As for the vintage speaker that you have- I have one also; this used a field coil energized directly from the wall socket, and the two really soft wires go to the speaker output terminals on the radio, or amp if it were to go to a record player.
There is a copper oxide rectifier on this unit, and it is likely in need of attention/replacement depending upon physical condition.
Here is a way to restore them, but I would not trust them.
You will pretty much have to remove the speaker assembly from the cabinet in order to do any work on it, and other work will require a lot of dis-assembly of the unit in some cases.
I have not made any effort to rework mine at this time, as there has not been a great need to do so, but a silicon rectifier with a current limiting reisistor in series should work (about 2000ohms and least 10 Watt should do the trick).
The old rectifier resembles the newer selenium rectifiers used in TV sets in the fifties and early sixties.
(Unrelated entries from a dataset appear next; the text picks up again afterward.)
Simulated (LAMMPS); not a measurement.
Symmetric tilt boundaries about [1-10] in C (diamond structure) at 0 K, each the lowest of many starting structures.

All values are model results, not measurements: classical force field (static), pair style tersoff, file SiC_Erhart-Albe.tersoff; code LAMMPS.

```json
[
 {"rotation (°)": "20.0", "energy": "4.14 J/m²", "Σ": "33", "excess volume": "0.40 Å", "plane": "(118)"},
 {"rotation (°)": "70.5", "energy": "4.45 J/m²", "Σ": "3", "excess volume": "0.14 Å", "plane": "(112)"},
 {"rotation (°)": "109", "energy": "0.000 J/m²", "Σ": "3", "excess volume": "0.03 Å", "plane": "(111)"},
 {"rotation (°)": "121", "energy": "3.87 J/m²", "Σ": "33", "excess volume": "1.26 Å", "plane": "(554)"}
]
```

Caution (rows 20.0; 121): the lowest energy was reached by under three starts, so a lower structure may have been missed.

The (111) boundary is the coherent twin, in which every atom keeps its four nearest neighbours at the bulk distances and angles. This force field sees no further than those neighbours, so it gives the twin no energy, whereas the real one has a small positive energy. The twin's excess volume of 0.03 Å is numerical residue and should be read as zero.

:Hello, I have replaced the audio interstage transformers and have no sound so I checked the speaker. two of the leads measure .9 ohms. the other two are open. I would think this is still a speaker with a voice coil, field coil and an output trans(looks like output trans built right into it. The back of the speaker where the voice coil is is shaped like a philco 80 cathedral wood case. speaker says magnavox company.....oakland california on it. 110 to 190 volts. I dont really understand why the two leads that are open are each insterted into the single wire phono jacks. Phono as i understand it is for a record player? So much for a simple field and voice coil speaker....I'm not sure what to check to tell if this speaker is any good. Is there a way to connect a regular 8 ohm speaker to see if the radio even works? The output transformer measures 5.13k ohms end to end. 4.99k end to center and center to the other end is 149.2 ohms. The other side if it measures .6 ohms.